At the last Legislative Management meeting of the 2016 interim, republicans in the North Dakota House voted against the Human Services Committee report. Why you might ask? Simply because they were still upset the committee was chaired by two Democrats. To them, it wasn’t important Rep. Kathy Hogan and I were elected by our peers to chair the committee in a bipartisan vote. The vote was, however, met with a cold stare from former Rep. Wes Belter and a red-faced, paper throwing, full of rage Rep. Al Carlson at the end of last legislative session. Apparently, a year and a half later their emotions were still running high.
During the November 11th meeting to adopt or reject the committee’s work, not a single question or comment was raised. In fact, Rep. Al Carlson wasn’t even seated in his Vice Chairman’s spot during the explanation of the report. Hearing no questions, Rep. Hogan moved to adopt the report. Rep. Dan Ruby seconded the motion to approve the report but moments later flipped his vote during the roll call after his leader Rep. Al Carlson cast his ‘No’ vote. A profile in courage.
Their vote against the report sends the signal they’re willing to put partisan politics over helping the most vulnerable in the state. The committee was tasked with addressing the ongoing behavioral health and addiction services shortage our state faces. Challenges people on both sides of the aisle agree need to be addressed. I fear this pettiness is a mere glimpse of what awaits us as we approach the 65th Legislative Session.
Their vote wasn’t against us “Democrats” though. It was a vote was against the father who came before our committee frightened for his child with a behavioral issue. He believes his child is a threat not only to himself but the community. Nowhere to turn for help in the state. It was a vote against your grandparents when they rejected looking into ways to keep them safe in their own homes and lend support for families that take care of them. It was a vote against saving the state money by keeping people with addiction out of our prisons and into treatment. It was a vote against decency and compassion.

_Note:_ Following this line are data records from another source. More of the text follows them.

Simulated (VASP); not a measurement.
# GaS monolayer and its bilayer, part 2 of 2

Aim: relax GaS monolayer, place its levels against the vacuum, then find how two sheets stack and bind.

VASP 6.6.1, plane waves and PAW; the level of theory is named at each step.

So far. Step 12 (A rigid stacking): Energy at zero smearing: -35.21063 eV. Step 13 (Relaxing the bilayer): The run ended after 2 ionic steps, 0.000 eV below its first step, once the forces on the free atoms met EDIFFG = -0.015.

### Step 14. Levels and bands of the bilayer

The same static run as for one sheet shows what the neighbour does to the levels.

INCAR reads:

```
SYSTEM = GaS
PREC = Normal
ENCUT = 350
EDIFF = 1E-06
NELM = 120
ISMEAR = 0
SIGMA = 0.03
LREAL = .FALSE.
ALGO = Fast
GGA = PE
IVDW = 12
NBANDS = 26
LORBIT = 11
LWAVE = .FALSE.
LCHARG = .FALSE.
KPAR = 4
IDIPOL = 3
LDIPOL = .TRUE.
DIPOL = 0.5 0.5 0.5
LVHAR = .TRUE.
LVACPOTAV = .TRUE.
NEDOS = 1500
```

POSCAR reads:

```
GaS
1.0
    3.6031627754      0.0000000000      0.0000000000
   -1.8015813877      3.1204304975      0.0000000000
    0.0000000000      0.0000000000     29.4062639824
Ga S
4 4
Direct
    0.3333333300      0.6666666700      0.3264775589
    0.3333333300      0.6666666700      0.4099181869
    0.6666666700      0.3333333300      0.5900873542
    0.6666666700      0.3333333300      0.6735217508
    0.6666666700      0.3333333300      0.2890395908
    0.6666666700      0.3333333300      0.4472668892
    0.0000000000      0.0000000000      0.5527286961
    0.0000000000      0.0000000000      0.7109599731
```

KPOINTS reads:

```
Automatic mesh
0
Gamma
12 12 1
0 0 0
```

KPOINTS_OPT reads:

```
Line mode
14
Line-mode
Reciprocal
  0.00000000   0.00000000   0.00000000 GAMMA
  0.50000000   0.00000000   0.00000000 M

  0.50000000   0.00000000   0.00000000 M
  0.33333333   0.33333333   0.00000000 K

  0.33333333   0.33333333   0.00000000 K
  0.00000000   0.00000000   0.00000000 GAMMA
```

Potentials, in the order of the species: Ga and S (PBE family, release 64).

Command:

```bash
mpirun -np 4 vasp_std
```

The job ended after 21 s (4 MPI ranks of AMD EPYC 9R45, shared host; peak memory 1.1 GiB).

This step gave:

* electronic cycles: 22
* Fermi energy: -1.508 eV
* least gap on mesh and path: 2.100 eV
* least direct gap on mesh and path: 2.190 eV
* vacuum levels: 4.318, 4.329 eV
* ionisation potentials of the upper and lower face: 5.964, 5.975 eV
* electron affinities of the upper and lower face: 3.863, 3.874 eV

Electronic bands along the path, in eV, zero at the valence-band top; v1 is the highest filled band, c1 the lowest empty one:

I’m glad there was enough decency and compassion with Senate Republicans to push these pragmatic and bipartisan solutions forward. Everyone on the committee, Republicans and Democrats, worked very hard for 15 months trying to solve the chronic challenges facing some of our neighbors. The final report was adopted, and bill drafts will be introduced in January. Now it is time to continue to pressure legislators like those pictured above into doing some good for the people they serve.